Innovative algorithm helps Ukrainian refugees find new homes

Following the success of ANNIE MOORE in 2018 – the first software developed to optimise resettlement outcomes for refugees – Alex Teytelboym has collaborated with HIAS and Andrew Trapp from Worcester Polytechnic Institute again to create another pioneering matching algorithm. The new platform, known as RUTH (which stands for Refugees Uniting Through HIAS) improves upon the previous version by allowing refugees and hosts to be matched through consideration of their preferences, thereby making the relocation process faster and more transparent, according to the developers:

“This is the first time ever that preferences of refugees and priorities of hosts have been systematically used in the resettlement process,” said Dr Trapp, Associate Professor of Operations and Industrial Engineering at Worcester Polytechnic Institute, “This is the first time ever that preferences of refugees and priorities of hosts have been systematically used in the resettlement process.”

Oxford Department of Economics Associate Professor Alex Teytelboym, added:

“We think people are more likely to thrive in places where they prefer to live. Citizens are given a choice about almost anything of such consequence — so why shouldn’t refugees?”

The platform has already achieved evident success in the form of the resettling of Odessa residents Max and Yuna* who fled Ukraine on the day the Russian invasion began in February 2022.

The couple, both in their early 20s, spent several months in Poland before they started applying for relocation to the United States with the help of HIAS in September. Max and Yuna were among the first to use RUTH; the new matching algorithm allowed them to list their preferences about where to be resettled, and any special requirements they might have.

Having arrived in the U.S. in November, they have now settled in the village of Huntington, New York, where they live in an apartment with their dog, Zhuzha. They knew from the beginning that they wanted to get to the New York City area, where Yuna has a friend with whom she has something important in common; “She sings for the Metropolitan Opera, and I’m an opera singer, too. So it’s a little connection that I had, the only one in America.”

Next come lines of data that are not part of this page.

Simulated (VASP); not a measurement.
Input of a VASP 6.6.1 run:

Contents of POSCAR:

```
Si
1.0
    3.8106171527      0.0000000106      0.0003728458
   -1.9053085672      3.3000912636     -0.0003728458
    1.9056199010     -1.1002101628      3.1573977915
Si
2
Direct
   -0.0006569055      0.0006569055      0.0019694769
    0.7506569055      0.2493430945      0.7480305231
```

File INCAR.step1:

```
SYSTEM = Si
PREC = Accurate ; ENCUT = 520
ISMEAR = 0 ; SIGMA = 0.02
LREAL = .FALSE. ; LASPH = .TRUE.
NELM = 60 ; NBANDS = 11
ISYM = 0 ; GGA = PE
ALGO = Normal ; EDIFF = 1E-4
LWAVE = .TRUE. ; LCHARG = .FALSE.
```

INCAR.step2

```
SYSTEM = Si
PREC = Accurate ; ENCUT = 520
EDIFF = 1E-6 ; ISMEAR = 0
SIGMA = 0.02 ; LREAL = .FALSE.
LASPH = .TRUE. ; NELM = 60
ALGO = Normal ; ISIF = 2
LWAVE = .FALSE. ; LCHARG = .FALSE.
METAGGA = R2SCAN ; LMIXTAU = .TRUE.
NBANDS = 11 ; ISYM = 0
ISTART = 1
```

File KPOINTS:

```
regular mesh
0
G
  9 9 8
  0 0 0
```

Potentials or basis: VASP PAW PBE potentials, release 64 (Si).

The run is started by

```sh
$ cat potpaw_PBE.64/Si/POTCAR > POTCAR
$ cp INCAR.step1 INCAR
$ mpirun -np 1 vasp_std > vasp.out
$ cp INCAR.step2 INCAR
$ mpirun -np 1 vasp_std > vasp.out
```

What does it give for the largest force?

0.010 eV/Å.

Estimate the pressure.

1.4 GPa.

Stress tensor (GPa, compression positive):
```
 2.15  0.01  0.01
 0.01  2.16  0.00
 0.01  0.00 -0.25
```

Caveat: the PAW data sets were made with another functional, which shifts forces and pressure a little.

The couple said their positive introduction to life in the U.S. has helped them cope with their sadness about leaving Ukraine, the difficulties communicating with relatives back home amid constant power outages, and the fear that they will never again see Max’s elderly relatives who are trapped in his Russian-occupied hometown in south-eastern Ukraine.

“We’re very grateful for HIAS that they invited us here in the first place,” Yuna said. “We will be grateful as long as we will be alive because it’s a very big decision for us to move so far from our home.”

HIAS is an organisation that works to provide vital services to refugees and asylum seekers around the world and advocates for their fundamental rights so they can rebuild their lives.